Fifteen years ago fracking, or hydraulic fracturing, irrevocably changed the global oil and gas sector. Today, technology developed in the wake of that transformation could be a catalyst to solve a major environmental problem around Middle Eastern oil production.

Tarek El Barkatawy, CEO of Egypt’s Tanmia Petroleum Company, is the man spearheading the introduction of small-scale, mobile, natural gas processing units to the Middle East. 

He wants to stop oil companies ‘flaring’, or burning off excess gas from oil fields and believes that if Tanmia can prove its efficacy in Egypt, the technology could take off in the rest of the Middle East and in Africa.


The Tanmia team during one of their office meetings. (Images via Facebook)

“It’s not only just for the sake of helping humanity, which is great of course, but also from an economical stand point you can get some benefit,” he told Wamda. “If we can avail a technology which is field-proven… if people can see it being applicable in a country which is really looking into every single penny, like Egypt, I think it will be generalized [throughout the region].”
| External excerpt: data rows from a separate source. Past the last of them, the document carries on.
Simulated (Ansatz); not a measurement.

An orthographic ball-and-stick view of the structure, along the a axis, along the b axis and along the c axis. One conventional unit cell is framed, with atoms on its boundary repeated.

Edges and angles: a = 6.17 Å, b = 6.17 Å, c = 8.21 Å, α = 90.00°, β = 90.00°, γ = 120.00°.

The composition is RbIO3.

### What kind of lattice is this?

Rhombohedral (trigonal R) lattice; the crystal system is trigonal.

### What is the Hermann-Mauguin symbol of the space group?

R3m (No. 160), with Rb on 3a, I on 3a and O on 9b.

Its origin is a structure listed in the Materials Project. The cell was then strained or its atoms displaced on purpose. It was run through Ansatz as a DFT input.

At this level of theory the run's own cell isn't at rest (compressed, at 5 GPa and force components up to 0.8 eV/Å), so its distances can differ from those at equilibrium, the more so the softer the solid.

El-Barkatawy thinks it’s a revolutionary idea, but first he’s got to convince Egypt’s oil and gas players to see the problem, as well as the opportunity he’s presenting to fix it.

The problem

Oil deposits don’t just contain oil; they also contain varying amounts of natural gas, which in itself can be separated into different categories and used for different things.

But oil producers don’t necessarily want that gas. The well could be too far from a market or a pipeline to transport it, there may not be enough gas to justify producing it, or the price might just not be high enough to bother doing anything with it, such as in Egypt where many existing contracts stipulate a price of $2.65 per million British thermal units (MMbtu) for natural gas.


The current solution is to burn off that unwanted natural gas via flare towers above ground.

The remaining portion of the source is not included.